Texas Attorney General Ken Paxton, once again focusing on “the most important issues” facing our schools, announced today (Thursday, May 7), that he is launching a statewide investigation into Independent School Districts across Texas “to ensure that schools are displaying the Ten Commandments in classrooms in compliance with Texas law.”
Paxton also wants to make sure that “school boards have taken necessary measures regarding the implementation of prayer time in compliance with the law.”
I guess since Republicans can’t be bothered to do anything to stop mass shootings in our public schools, posting the 10 Commandments and allowing prayer in schools is the next best thing?
Anyway ….
Paxton, who continues to misuse the office of Texas Attorney General to campaign against incumbent John Cornyn for the GOP nomination for U.S. Senate through ridiculous “investigations” such as this, declared in a press release, “I will always fight for students’ fundamental right to pray in our schools and work to ensure that Texas kids are able to learn from the Ten Commandments daily.
“Texas schools districts must comply with Texas law by displaying the Ten Commandments and taking a school board vote regarding the implementation of prayer time in schools. I will never stop defending our students’ religious freedom and the moral foundation of our nation,” he said.
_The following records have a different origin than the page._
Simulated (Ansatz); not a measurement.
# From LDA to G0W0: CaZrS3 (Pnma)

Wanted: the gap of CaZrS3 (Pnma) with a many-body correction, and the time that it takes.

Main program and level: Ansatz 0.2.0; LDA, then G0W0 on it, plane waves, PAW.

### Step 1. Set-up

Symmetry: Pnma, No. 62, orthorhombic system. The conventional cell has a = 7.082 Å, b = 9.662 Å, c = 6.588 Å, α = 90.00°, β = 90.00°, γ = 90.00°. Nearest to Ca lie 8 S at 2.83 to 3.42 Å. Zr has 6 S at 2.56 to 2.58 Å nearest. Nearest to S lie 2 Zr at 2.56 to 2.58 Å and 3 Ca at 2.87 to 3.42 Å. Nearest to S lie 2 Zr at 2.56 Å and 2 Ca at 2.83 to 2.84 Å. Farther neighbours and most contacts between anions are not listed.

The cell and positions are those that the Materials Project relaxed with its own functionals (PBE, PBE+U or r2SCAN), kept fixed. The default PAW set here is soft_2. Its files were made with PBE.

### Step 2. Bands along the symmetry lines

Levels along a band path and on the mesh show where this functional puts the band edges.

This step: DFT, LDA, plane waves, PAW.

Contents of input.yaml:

SB 10, requiring public schools to display donated copies of the Ten Commandments that meet certain specifications was passed by the Legislature during the 89th session and took effect Sept. 1 last year. Also passed and put into effect was SB 11which requires school boards across the state to vote on whether to implement a designated time for prayer and reading of the Bible or other religious texts.
Meanwhile, 28 schoolchildren and four teachers have died in mass shootings IN THEIR FREAKING CLASSROOMS in the last eight years in Texas. That includes the eight high school students and two teachers gunned down at Santa Fe High School (Santa Fe, Texas) on May 18, 2018, and the 20 elementary school babies and two teachers massacred at Robb Elementary School in Uvalde on May 24, 2022 as law enforcement officers stood in the school’s hallways listening to the gunfire as children died.
According to the Sandy Hook Promise — an organization founded to address gun violence in the wake of the Dec. 14, 2012, shooting at Sandy Hook Elementary in Newton, Conn., in which 20 first-grade students and six educators were murdered — in the most recent years in which such data is available, Texas had the 24th-highest firearm death rate in the U.S., and gunfire was the leading cause of death in this state for school children, with 276 children shot to death.
Sandy Hook Promise also notes that there have been 31 mass shootings recorded here in the Lone Star State.
But yeah, sure, let’s be absolutely positive that schools are unconstitutionally displaying the Ten Commandments in classrooms and unconstitutionally allowing and promoting prayer in schools. Thanks Ken Paxton for wasting time and taxpayer dollars on the things that REALLY count.